Upon Attempting to Be a Novelist

All praise to any novelist who takes us out onto thin ice, under which large, dark shapes are discernibly swimming. Michael Cunningham

As a rule it is not a good idea to tell someone a story before you write it. Any comments or feedback will distort your vision before you have committed the words to paper or cyber-storage. About eight months ago I told two good friends and trusted critics the first part of my novel. I had what I thought were all 35,000 words written and I was interested in their reaction to the big reveal that finishes part one. Indeed it was at this point all of my large, dark shapes came into view and I did indeed have my readers out on very thin ice without them even noticing they had been led out onto a lake.

Unfortunately, neither of them liked the dark turn my story takes and I was concerned that the tale was way off track. So I turned back to the pages and began to edit, I could have simply changed the big reveal but I was sure I had it right. Must have been the lead-up twas lacking. After several weeks the 35,000 words had burgeoned to 63,000 and I sent the newly fattened part one out to six readers, including those same two I had verbally told the story. Lo and behold none of them were put off by the big reveal, in fact, the two who had been less than luke warm originally were glowing with their praise.

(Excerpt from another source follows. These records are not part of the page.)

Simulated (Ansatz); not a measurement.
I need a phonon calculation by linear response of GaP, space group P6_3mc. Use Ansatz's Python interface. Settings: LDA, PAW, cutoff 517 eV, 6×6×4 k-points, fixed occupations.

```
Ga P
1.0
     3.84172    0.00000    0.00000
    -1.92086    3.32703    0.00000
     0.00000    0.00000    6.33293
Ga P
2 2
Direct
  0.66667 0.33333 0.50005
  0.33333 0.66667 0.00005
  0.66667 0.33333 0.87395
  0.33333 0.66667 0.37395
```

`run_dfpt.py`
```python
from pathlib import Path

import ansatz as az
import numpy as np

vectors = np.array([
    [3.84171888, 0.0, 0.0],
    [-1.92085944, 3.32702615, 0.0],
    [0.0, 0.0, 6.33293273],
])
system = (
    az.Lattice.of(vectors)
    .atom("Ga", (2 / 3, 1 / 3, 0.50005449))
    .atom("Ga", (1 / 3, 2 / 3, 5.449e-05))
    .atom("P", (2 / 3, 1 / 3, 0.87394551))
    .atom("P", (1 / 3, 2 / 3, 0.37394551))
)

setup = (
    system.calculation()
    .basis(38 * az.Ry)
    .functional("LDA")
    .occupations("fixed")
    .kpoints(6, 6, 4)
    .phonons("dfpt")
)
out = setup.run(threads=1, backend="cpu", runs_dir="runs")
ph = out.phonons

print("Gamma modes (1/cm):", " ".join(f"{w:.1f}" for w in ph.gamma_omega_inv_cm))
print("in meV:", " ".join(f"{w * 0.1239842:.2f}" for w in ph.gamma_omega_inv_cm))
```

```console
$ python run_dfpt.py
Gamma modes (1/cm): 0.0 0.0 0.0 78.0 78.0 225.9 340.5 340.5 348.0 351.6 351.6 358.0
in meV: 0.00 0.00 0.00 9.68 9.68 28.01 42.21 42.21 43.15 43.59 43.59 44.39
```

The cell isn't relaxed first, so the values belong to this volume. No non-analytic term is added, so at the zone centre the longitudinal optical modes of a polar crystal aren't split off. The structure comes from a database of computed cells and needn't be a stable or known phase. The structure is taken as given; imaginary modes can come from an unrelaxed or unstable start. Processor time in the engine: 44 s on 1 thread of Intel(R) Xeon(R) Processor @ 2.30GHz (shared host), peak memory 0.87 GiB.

I pondered this for a few moments and realized I had attempted to condense my well structured dark forms into a two minute verbal summary. Clearly, darkness needs some time to build. I needed those thousands of words to lure my readers out onto the dangerously thin ice and then and only then to reveal the sinister shadows beneath them. 

Lesson learned, I ain't tellin' nobody no stories no more; at least not ones that are going to take hundreds of thousands of words to deliver all the darkness and shadows.